Notes From the Writing Abattoir

Love of writing is a very peculiar kind of love. We spend hours alone, putting imaginary people through the paces, forsaking sleep and mental health in favor of coffee and scrawled character charts. We construct entire imaginary lives and then end them, in a way designed to upset those real people who have spent their time and money for the privilege of being upset.

But we love our characters, and that’s why, when we unleash some hellish fate on them, we’re polite enough to sigh and say “oh, you poor bastard” before picking up the knife again. And sometimes those characters and subplots and brilliant passages have to leave the story entirely.

Angela Goff (via @sirra_girl)calls this “stabby love,” and I think it’s a proper term. We hold knives to the throats of our characters, daring them to get out of the situations we’ve put them in. Challenging them. Be more interesting. More exciting. Be vital to the story — or you die.

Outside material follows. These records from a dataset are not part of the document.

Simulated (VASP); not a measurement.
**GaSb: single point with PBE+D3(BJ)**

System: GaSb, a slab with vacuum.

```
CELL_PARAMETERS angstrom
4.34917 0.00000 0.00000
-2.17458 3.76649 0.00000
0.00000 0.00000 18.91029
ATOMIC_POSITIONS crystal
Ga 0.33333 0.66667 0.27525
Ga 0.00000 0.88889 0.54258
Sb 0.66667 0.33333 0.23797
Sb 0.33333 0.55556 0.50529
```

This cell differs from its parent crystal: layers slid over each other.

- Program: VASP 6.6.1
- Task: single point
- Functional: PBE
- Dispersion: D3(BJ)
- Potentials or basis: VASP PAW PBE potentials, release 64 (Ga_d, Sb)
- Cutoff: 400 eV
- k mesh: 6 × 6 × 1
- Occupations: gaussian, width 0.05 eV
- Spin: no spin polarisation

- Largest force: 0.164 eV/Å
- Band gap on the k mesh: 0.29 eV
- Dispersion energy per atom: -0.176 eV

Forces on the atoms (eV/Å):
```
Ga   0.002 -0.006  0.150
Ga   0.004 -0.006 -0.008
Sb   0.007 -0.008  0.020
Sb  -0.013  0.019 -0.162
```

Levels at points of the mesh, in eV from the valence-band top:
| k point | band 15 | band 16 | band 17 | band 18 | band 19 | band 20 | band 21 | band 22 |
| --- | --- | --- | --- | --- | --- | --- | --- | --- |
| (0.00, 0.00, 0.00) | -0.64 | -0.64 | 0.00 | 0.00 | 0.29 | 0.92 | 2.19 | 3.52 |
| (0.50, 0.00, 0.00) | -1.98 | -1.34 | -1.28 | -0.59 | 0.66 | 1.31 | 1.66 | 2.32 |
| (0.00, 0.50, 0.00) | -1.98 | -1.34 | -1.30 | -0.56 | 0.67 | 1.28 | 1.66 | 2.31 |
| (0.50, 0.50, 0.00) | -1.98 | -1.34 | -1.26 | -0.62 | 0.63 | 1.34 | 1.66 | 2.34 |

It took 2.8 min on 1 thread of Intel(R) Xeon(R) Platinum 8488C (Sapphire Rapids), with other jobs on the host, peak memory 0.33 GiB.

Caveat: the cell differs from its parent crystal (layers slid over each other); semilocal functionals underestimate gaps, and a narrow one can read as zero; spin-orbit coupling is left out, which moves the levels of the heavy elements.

If this seems a bit morbid, well, I guess it is. I don’t think dropping entire characters and storylines is a pleasant task — but it’s a necessary one. When it comes to editing, you can’t be a loving mother or father. You’re a narrative hitman, and your mission is to root out everything that isn’t the story.

The needs of the many outweigh the needs of the few, or the one, as Kirk said in Star Trek II. In that movie, Spock died so the rest of the crew could live. In your writing, sometimes characters and subplots must die unmourned so that the rest of your story can live.

They don’t get any heroic speeches — they’re simply gone, perhaps to live again in some other story. Perhaps not. Writers are constantly making compost heaps of their own work, and some of those old ideas will thrive in new soil. But not everything returns, and that’s as it should be.

This is rarely easy. A beloved character can seem vital even when they’re not. It’s very easy to rationalize their existence, to alter the story to keep them around, when you need to just cut them. A great subplot or even an eloquent passage can be a liability if it drags the rest of the story down. It is a hard heart that kills.

But remember that you only kill out of love. Yeah, okay, that’s fairly ghoulish, but that’s the writing abattoir for you. You’re serving the rest of the story — trimming away dead material so that the rest can thrive.

So raise a toast to your brave, unnecessary characters, and do what must be done.